The Australian philosopher David Chalmers (1966— ) is best known for his work in philosophy of mind. He is a professor at the Australian National University.
Chalmers first addresses the difference between the two types of problems in the science of the mind. The easy problems, he says, are the ones that have to do with how the brain functions and handles specific tasks. The hard problem, however, is how and why the brain gives rise to consciousness at all. Although many theories address the weak problems, Chalmers does not agree that the hard problem is addressed at all by the scientific community.
He then argues for a version of property dualism. In making is his point, Chalmers invokes the Mary’s Room thought experiment from Frank Jackson. He supposes that if someone (Mary, in the example) spends her whole life without seeing colour, yet learns all of the physical and neurological facts about it, she still learns something new about colour when she sees it for the first time with her own eyes.

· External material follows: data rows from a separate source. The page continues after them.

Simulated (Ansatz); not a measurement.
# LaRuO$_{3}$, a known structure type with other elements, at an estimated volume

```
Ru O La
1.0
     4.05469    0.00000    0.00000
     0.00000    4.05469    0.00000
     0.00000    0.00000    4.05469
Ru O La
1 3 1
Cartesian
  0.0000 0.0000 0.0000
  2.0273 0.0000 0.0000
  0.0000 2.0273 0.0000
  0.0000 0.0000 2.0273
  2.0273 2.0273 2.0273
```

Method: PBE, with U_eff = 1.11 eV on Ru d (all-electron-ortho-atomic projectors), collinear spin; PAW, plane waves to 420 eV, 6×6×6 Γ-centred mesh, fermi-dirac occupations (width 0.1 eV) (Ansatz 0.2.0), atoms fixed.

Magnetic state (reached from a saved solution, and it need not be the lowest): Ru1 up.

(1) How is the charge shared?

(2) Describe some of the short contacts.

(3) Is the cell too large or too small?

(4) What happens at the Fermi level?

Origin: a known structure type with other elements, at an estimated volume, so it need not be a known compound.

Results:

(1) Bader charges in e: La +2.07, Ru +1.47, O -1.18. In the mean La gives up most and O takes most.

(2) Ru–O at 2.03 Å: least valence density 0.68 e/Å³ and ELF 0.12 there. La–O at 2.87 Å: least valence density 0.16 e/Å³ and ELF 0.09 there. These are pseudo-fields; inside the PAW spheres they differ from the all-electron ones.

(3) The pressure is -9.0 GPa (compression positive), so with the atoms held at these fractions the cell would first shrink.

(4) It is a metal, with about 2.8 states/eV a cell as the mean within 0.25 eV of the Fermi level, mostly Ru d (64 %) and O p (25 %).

Chalmers believes that this argument proves the existence of a non-physical fact about consciousness. Therefore, there must be something beyond the physical world as it is known that must account for consciousness. He points out that physics attempts to provide a “theory of everything”, but it will continually fail to do so as long as it fails to include consciousness in its considerations.
As with previous unexplained phenomena, Chalmers supposes that the solution is to add a fundamental feature in order to close the explanatory gap between physics and consciousness. He argues that there must be some new mental properties, what he calls “psychophysical laws”, that must be accounted for, and that those properties must not be reducible to the physical properties of the brain.
Chalmers doesn”t suppose to know what those things are, however. He speculates that it may be the case that information theory will come into play — that information-bearing systems give rise to a certain experiential property. The more complex the system, the greater that experiential property becomes, until it becomes conscious.
A potential problem with this speculation, which Chalmers acknowledges, is that it may imply the consciousness of things that we would not normally consider to have consciousness at all. For instance, Chalmers wonders if this means that a thermostat may have some experiential properties, even if they are especially dull. He does not commit to the notion that they do, but the possibility remains in the more speculative area of his thought.